Yarn Count/Linear Density | Determination of Yarn Count

The thickness or diameter of a yarn is one of its most fundamental properties. However, it is not possible to measure the diameter of a yarn in any meaningful way. This is because the diameter of a yarn changes quite markedly as it is compressed. Most methods of measuring the diameter of yarn, apart from optical ones, involve compressing the yarn as part of the measurement process. Therefore the measured diameter changes with the pressure used so that there is a need for agreement on the value of pressure at which the yarn diameter is to be defined. On the other hand optical systems of measuring yarn diameter have the problem of defining where the outer edge of the yarn lies as the surface can be rather fuzzy, having many hairs sticking out from it.
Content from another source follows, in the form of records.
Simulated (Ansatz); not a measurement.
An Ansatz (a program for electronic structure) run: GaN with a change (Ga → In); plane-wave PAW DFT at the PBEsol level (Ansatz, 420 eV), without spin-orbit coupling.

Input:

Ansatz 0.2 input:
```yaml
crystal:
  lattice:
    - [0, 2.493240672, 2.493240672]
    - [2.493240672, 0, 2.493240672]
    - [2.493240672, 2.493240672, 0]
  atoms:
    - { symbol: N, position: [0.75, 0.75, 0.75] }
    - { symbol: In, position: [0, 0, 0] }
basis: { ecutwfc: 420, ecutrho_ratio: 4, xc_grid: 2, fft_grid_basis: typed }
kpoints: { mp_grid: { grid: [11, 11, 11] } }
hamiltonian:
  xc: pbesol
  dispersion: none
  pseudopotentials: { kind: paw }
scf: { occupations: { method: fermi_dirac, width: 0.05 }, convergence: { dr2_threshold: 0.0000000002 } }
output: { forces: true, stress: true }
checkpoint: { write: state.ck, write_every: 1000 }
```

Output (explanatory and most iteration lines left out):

Therefore the positioning of the yarn boundaries is subject to operator interpretation. Because of these problems a system of denoting the fineness of a yarn by weighing a known length of it has evolved. This quantity is known as the linear density and it can be measured with a high degree of accuracy if a sufficient length of yarn is used. There are two systems of linear density designation in use: the direct and the indirect.

Direct System

The direct system of denoting linear density is based on measuring the weight per unit length of a yarn. The main systems in use are:

• Tex - weight in grams of 1000 metres
• Decitex - weight in grams of 10,000 metres
• Denier - weight in grams of 9000 metres
1 tex = 10 decitex.

Tex is the preferred SI unit for linear density but it is not yet in common use throughout the textile industry. Other direct systems can be converted into tex by multiplying by the appropriate factor. In the direct system the finer the yarn, the lower is the linear density.

Indirect System

The indirect system is based upon the length per unit weight of a yarn and is usually known as count because it is based on the number of hanks of a certain length which are needed to make up a fixed weight. This is the traditional system of yarn linear density measurement and each branch of the industry has its own system based on the traditional length of hank associated with the locality and the type of yarn manufactured.

The main English ones which are still used every day in the relevant parts of the industry are:

• Yorkshire Skeins Woollen Ny

Count = number of hanks all 256 yards long in 1 pound

• Worsted Count New

Count = number of hanks all 560 yards long in 1 pound

• Cotton Count Nec

Count = number of hanks all 840 yards long in 1 pound

• Metric count Nm

Count = number of kilometre lengths per kilogram

In the indirect systems the finer the yarn, the higher the count. One way of measuring count is to measure the linear density using the tex system in the first instance and then to convert the result to theappropriate count system using the appropriate conversion factor K .

Count =K/Tex 


Anonymous said...

I find this write up very educating and I would be very grateful if this question is solved for me:

A piece of cloth measuring 100m long and 36cm wide has 40 ends per cm; 45 picks per cm and yarn is 10tex. Determine the weight of warp required to weave the cloth.

Anonymous said...

Very good job. may you please help me to solve this question?

A piece of cloth measuring 100m and 36cm wide has 40 ends per cm; 45 picks per cm and yarn is 10tex. determine the weight of warp requied to weave the cloth.

Anonymous said...

I have one question.
All fabric has count and construction.
For example twill fabric 108x56 / 16x20.
108x56 I understand and am clear that 108 is warp thread and 56 is weft thread count per square inch.